Until last year, the pixie-like, German-born Becker programmed all the venue’s events herself. Now, she says, close to 90 percent of them are organized and promoted by other groups — and there’s almost always something going on. “That transition was the key” to staying in business, Becker says. This year, for the first time, the place is breaking even.
Big Picture continues to offer its own regular events: high-definition broadcasts of Metropolitan Opera performances, karaoke, a jazz brunch, kids’ playgroups and the popular Valley Nite each Wednesday, which features $1 drafts and $6 movies. But it’s the consistent and diverse community offerings that make the place buzz.
Becker was living in New York City with Jarecki when she first came to the Mad River Valley about 13 years ago — she worked a seasonal job at the Vermont Icelandic Horse Farm in Moretown. At the time, she observed a dearth of community gathering places. In Germany, Becker notes, “Cooking together, eating together, hanging out together was much more present in daily life than I found here.”
So, when the couple moved to Vermont with their daughter after September 11, 2001, Becker began angling to fill that void. She got involved with the Eclipse, the movie theater and bar that preceded Big Picture, and for several years organized a human-rights-oriented film festival there. When the Eclipse closed in 2005, Becker and Jarecki bought it. “I had never run a business,” she admits. “It was a stretch. But it was a time in life where it just seemed like an opportunity.”

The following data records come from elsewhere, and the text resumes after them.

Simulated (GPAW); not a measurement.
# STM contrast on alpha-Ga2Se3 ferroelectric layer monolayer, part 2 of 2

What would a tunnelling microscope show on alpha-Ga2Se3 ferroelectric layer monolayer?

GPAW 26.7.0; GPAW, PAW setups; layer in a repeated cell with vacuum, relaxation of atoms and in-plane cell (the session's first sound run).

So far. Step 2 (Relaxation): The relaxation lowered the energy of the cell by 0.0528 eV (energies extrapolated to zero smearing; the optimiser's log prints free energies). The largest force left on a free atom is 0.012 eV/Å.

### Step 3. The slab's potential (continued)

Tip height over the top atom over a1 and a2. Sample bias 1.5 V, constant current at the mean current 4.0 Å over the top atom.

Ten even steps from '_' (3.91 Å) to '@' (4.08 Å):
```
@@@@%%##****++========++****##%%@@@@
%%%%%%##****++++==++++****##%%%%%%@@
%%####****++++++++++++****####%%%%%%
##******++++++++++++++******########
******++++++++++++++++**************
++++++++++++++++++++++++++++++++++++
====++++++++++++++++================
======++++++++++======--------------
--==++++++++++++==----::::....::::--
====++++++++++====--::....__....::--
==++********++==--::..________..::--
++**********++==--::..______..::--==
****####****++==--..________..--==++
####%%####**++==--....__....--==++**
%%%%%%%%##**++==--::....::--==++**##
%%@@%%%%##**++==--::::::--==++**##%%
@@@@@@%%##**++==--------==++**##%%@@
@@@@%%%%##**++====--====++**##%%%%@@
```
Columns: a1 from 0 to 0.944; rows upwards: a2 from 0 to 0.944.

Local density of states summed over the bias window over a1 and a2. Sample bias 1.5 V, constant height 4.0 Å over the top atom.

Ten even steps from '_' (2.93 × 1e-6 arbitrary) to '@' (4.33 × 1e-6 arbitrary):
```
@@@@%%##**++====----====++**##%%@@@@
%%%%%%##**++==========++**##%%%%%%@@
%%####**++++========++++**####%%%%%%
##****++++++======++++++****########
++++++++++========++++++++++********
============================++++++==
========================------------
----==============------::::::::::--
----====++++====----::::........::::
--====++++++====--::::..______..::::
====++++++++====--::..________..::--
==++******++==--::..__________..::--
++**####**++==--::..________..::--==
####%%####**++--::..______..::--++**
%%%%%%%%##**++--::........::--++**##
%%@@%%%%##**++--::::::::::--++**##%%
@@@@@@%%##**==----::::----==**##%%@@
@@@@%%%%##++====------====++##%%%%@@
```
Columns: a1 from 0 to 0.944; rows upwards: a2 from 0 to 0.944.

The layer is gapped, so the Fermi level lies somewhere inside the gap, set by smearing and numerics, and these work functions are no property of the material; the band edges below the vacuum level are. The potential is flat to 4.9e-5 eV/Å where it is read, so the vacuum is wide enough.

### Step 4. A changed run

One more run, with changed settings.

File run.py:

The couple renovated the 1982 building, adding a kitchen, wood floors and booths in the area that would become the restaurant. They tore out the slanted floor in the larger theater and replaced it with a dance floor. Becker had a clear concept from the start: She wanted to create “a local gathering place with a global dimension,” she says. “It became really clear really quickly that, in order to make this work, we’d have to offer a whole range of things.”
For now, the combination seems to be working, thanks to the community events and, of course, the restaurant and bar, which adjoin the two theaters. The whole place has a slightly eccentric, vintage look. The walls are decorated with old movie posters and framed antique postcards. The bar looks more like a soda fountain, with a row of Barbie dolls arranged above the top shelf of liquor. Outside, colorful lights surround a patio where twenty- and thirtysomethings drink their drafts on warmer nights.
Well-worn couches are everywhere — on the stage, in the theaters, in the bar — which may be one reason regulars treat the place like their living room. “The other day I had to tell a guy to take his feet off the table,” Becker says with a smile. At a movie, a couple snuggle in the clamshell love seat in the back of the theater, feet on the seats in front of them.
Later in the week, friends of the venue gather for an auction in the same theater that hosted the scientists. The proceeds will help Big Picture pay for new insulation and other building upgrades to improve energy efficiency. Community members have donated unusual gifts for the auction, including a “jam session” with local architecture legend Dave Sellers; and a three-course German meal at Becker’s house, with yodeling by the host. The event is also a potluck, even though the restaurant is just feet away. The smells of barbecued chicken and slow-cooked chili fill the theater.
After every few items auctioned, the Waitsfield a cappella group In Cahoots perform a barbershop song. The four ladies in matching red tops clearly have a lot of friends in the audience. When they sing, “How do you like your eggs in the morning? I like mine with a kiss,” a wave of hooting and hollering rolls through the theater.
Out in the bar, it’s a whole different vibe. Tim Holter is having a beer, marveling at the guy playing the squeezebox with the French cabaret band Déjà Nous. “It’s a meeting place for all of us,” he says, and, as if on cue, his three kids come streaming into the bar to say hi. Then so does his wife, Gracie.
The Holters moved from Los Angeles to Warren about four years ago and are regulars at Big Picture. Tim’s band, Tim & Heff, often plays in the bar, and Gracie makes what she claims are the best tamales in Vermont on the first Thursday of each month for the restaurant’s Mexican night.
It’s exactly what Becker envisioned five years ago when she set out to create a local gathering place. “For the longest time, I was putting out flyers and begging people to come here,” she says. “Now, each group brings their own people.”
Still, Becker dreams of reaching an even broader community. She’s applied for nonprofit status for something she’s calling the Bigger Picture Community Fund, which she hopes will support more educational programming at the theater. Meanwhile, she’s open to just about anything.
“Even if I let people do something for free here, if they bring 20 people, I benefit because maybe they have dinner,” Becker points out. “The symbiotic relationship … I love it. I think without that, we’d still be really struggling.”